During a visit to the Major Roman Seminary to celebrate the feast of its patroness, Our Lady of Trust, Pope Benedict XVI discussed the concept of freedom explaining that it is only achieved in service to others.

The Pope’s visit, which took place Friday, began at a “lectio divina” for the seminarians on the Letter of St. Paul to the Galatians.  The Holy Father commented on the words of the Apostle of the Gentiles in his Letter to the Galatians - "you were called to freedom." 

Benedict XVI asked: "What is freedom? How can we be free? St. Paul helps us to understand this complex question of freedom" when he says "do not use your freedom as an opportunity for self-indulgence, but through love become slaves to one another."

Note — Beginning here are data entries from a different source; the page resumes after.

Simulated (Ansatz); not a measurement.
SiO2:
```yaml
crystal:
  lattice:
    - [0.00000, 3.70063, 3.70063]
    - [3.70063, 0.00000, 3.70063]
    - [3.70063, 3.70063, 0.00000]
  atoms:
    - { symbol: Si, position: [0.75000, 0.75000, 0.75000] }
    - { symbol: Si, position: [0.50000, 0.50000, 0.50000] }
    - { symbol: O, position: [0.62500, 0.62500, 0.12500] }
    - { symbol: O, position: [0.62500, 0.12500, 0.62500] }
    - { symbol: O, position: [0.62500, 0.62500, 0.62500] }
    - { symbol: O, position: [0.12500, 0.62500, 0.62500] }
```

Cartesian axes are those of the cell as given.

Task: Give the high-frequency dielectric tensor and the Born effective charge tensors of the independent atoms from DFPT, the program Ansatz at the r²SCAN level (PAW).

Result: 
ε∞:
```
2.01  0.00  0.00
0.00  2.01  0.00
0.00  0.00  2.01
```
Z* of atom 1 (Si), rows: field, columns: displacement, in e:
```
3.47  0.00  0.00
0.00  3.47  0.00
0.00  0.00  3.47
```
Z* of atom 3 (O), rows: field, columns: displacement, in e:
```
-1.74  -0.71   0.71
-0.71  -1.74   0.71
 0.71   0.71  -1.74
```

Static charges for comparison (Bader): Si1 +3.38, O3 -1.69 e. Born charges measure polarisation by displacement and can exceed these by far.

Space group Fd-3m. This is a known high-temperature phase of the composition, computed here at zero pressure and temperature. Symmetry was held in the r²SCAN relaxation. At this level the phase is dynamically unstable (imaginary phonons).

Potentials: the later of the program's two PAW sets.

He continued by exposing the differences in the true definition of freedom and the world’s view of the concept: "The absolute self who depends on nothing and no-one seems truly and definitively to possess freedom. I am free if I depend on no- one, if I can do anything I want. Yet this absolute exaltation of self is 'flesh,' in other words degradation of man. It is not the conquest of freedom. Libertinism is not freedom, rather it is the failure of freedom."

"Paradoxically, freedom is achieved through service," he explained.

"Our truth is that we are, first and foremost, creatures, creatures of God, and we live in a relationship with the Creator. We are relational beings, and only by accepting this fact do we enter the truth. Otherwise we fall into lies and there, in the end, we destroy ourselves. ... The only human freedom is shared freedom."

"Man has need of order, of laws, in order to realize his freedom, which is a freedom he shares with others. ... If there is no shared truth about man, ... all that remains is positivism and people get the impression of something imposed from outside, even violently imposed. Hence this rebellion against order and laws, as if they represented a form of slavery."

The Holy Father drew his address to a conclusion by referencing a passage in the Letter to the Galatians in which Paul writes: “If you bite and devour one another, take care that you are not consumed by one another’.”

“We see similar things happen today when, rather than entering into communion with Christ, with the Body of Christ which is the Church, everyone wants to be better than everyone else and, with intellectual arrogance, wants to make it known that they are best.

“This gives rise to destructive polemics,” he continued, “to a caricature of the Church, which should be of one heart and soul.”

By listening to the warning from St. Paul, we must examine our own consciences: “not thinking we are better than others, but discovering ourselves in the humility of Christ, in the humility of the Virgin Mary, entering the obedience of the faith. In this way the great spaces of truth and freedom in love open before us."